Jennifer Burgin was one of the educators who joined us at the 2018 Explorers Festival. Jennifer is an educator at Oakridge Elementary in Arlington, Virginia, a part of Arlington Public Schools. She was named Arlington Teacher of the Year in 2016 and has co-authored a nonfiction children’s book, A is for Arlington. As a 2017 Grosvenor Teacher Fellow, Jennifer shared her experiences over the last year, her work after completing an expedition to the Galápagos Islands, and her plans for future exploration. For more from Jennifer, follow her on Twitter @MrsJBurgin or on her blog, Educator Explorer.
This interview has been edited and condensed.
Tell us a little bit about yourself, your background in education and what makes you passionate about your work.

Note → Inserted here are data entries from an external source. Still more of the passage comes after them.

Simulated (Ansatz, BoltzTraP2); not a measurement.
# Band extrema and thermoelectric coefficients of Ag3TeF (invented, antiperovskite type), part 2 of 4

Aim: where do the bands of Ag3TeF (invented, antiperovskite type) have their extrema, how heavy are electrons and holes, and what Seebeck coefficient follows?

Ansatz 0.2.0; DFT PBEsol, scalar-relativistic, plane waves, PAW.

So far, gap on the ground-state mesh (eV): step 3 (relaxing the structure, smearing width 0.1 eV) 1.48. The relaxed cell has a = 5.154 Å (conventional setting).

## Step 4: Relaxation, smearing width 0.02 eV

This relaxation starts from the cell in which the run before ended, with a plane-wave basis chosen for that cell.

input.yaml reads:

It’s funny because I never thought I would be an educator. I had these other plans, but people in my life kept encouraging me to look at education. Not realizing that something was already part of my identity and part of who I am in my strengths was a really interesting experience for me.
Fast-forward a little bit in my career, and the next step was becoming a teacher-leader. I always thought that as an educator, that’s all you did: you taught children. But here I was given the opportunity to lead educators, so there was another thing that I thought I’d never end up doing.
I think the most recent thing that’s been a surprise for me has been being an educator-explorer. I always joke with people at National Geographic that I was a self-proclaimed indoor cat. I spent a lot of time playing inside and working inside. Right now, my identity as an educator is shifting as I work to get children to think not only outside the classroom but to go virtually or through literature and online platforms to explore other places and to think of themselves as people who go further.
How did you incorporate lessons from your Galápagos expedition back into the classroom?
I had this great plan for my second-grade classroom heading into the Galápagos expedition. I gathered what I needed for my plan, and when I came back, my principal sat me down and said, “I have this vision of you in kindergarten, will you go?”
I said yes! I was excited about it, but then I thought about all my plans. How am I supposed to share Galápagos now? I had a little bit of a shame period where I was unsure about what I was going to do. So I wrote to people on the National Geographic Educator Community because I was stuck. I didn’t know how to do this with kindergarteners. Even though it’s only a two-year difference, they are very different people; this is the foundation of their educational path.
After some time, I put the shame aside. I had to push forward, go through my certification and tell my story—and my children deserve that story!
It just so happened that we were given the opportunity to adopt a 25-year-old aquatic turtle named Rocky, and the children were so fascinated by her. Just the simplicity of her walking, climbing or eating fascinated them, and I realized that she was my gateway.
I decided I was going to connect the children to Galápagos through Rocky. So I began a unit on living things, and the lens was turtles and tortoises. We took field notes on Rocky, we imitated turtles, tortoises, and sea turtles with our bodies, and the unit ended with the children doing a research project. They got to pick a tortoise, a turtle, or a sea turtle, and illustrate their knowledge and why they care about the creature. It was really beautiful.
At first, I was really ashamed because I thought I didn’t have anything—and it turns out I had everything, I just needed to be comfortable shifting.
You’ve written a blog post for us in the past, and in it, you described how exploring beyond your comfort zone is “where the magic happens.” What topic do you want to explore next?
I am putting together a TED Talk with a good friend of mine who is the Virginia teacher of the year. I’m not sure if I’ll ever get to do the TED Talk but it’s all about identity and how when you think you’re one thing it can be really hard to change that. It is especially difficult when you’re known for being good at one thing. I earned the Grosvenor Teacher Fellowship as a second-grade teacher and the year before that my county awarded me teacher of the year as a second-grade teacher. I dealt with a lot of identity-shifting where I asked myself, if I’m not a second-grade teacher, what’s my value? Do I still have a place? Am I still good enough? It was a really vulnerable place so that’s why I am exploring identity right now.
In the same blog post, you also encourage educators to see themselves as explorers. How would you advise educators to encourage their students to do the same?
I think mentoring with someone who is an explorer. For example, the Explorer Classroom program—I think that’s a great gateway to connecting students with experts in their fields. Also asking to be partnered with someone either through National Geographic or even someone in your community who can contribute to the learning experience in your classroom. Finding people who can be experts and asking them to come in and participate.
Children love meeting people who do something specific, something that they’ve mastered and have become experts in. When children are able to mimic those experts, it inspires them to put the same amount of dedication into their work.